Representing the first major update to the 60-year-old International Coffee Agreement in 15 years, the International Coffee Organization has announced the landmark International Coffee Agreement 2022.
First established to regulate coffee export quotas in 1962 to help steady global coffee prices, the International Coffee Agreement has historically been a multilateral agreement among governments representing both coffee-producing and coffee-consuming countries.
While government membership remains central to the new agreement, the 2022 iteration for the first time welcomes the private sector — including what the ICO described as “the world’s biggest retailers, roasters and manufacturers” — as equal affiliate members.
New ICO Executive Director Vanusia Nogueira of Brazil suggested the agreement will facilitate a more “unified front” for addressing the broad range of issues facing the global coffee industry.
“We are entering a new era of cooperation with the private sector thanks to the landmark International Coffee Agreement 2022,” Nogueira said in an announcement from the ICO today. “The arrival of the world’s biggest high-street names and manufacturers as well as smallholders means that the whole coffee value chain can now address the biggest challenges facing the global sector in a way that is fair for all.”
The agreement’s new mandate to absorb private sector participation comes at a time when, despite sweeping economic and social sustainability claims among most of the world’s largest private-sector coffee companies, poverty, food insecurity, environmental degradation and a host of other factors continue to affect coffee farmers all over the world.
It also comes approximately a decade after the ICO’s own report on macro-economic trends in the free-market period that started in 1989, when export quotas were no longer part of the International Coffee Agreement. The market period, which continues today and is driven primarily by private actors, has been characterized by extreme price volatility, sustained low FOB prices overall and repeated price shocks to coffee producers over the decades.
According to the 2020 edition of the Coffee Barometer, nearly half of the world’s coffee is exported by just five companies, while the 10 companies roasting approximately 35% of the world’s coffee generated revenue of approximately $55 billion in 2019. Meanwhile, producing countries receive less than 10% of that value at export, according to the document, with a far smaller percentage going to the world’s approximately 12.5 million smallholder farmers.
The new International Coffee Agreement follows the work of the ICO’s previously established “Public-Private Task Force,” which outlined a pre-competitive “shared vision” and “roadmap” amidst the most recent price crisis of 2018-19.
In today’s announcement, Nogueira stated, “The new Agreement is an effective instrument to paving the way to a more unified front, establishing a consensus and shared vision on how to best implement and promote actions by governments and the private sector, while also engaging all key coffee-related institutions, NGOs, international and financial institutions plus other development partners, research bodies and academia.”

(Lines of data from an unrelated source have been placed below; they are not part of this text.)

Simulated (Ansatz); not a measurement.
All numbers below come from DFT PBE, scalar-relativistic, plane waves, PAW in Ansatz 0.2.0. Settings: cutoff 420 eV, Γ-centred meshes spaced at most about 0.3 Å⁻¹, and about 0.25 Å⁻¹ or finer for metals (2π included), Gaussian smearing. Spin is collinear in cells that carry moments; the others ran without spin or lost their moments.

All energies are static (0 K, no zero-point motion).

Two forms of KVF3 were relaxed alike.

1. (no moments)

Currently, International Coffee Agreement member governments represent 93% of the world’s coffee production and 63% of the world’s consumption.
Notable government membership changes in recent years have been the 2018 withdrawal of the United States following the “America First” agenda of the Trump administration, the 2020 withdrawal of major Central American producer Guatemala, and the 2022 withdrawal of major East African producer Uganda.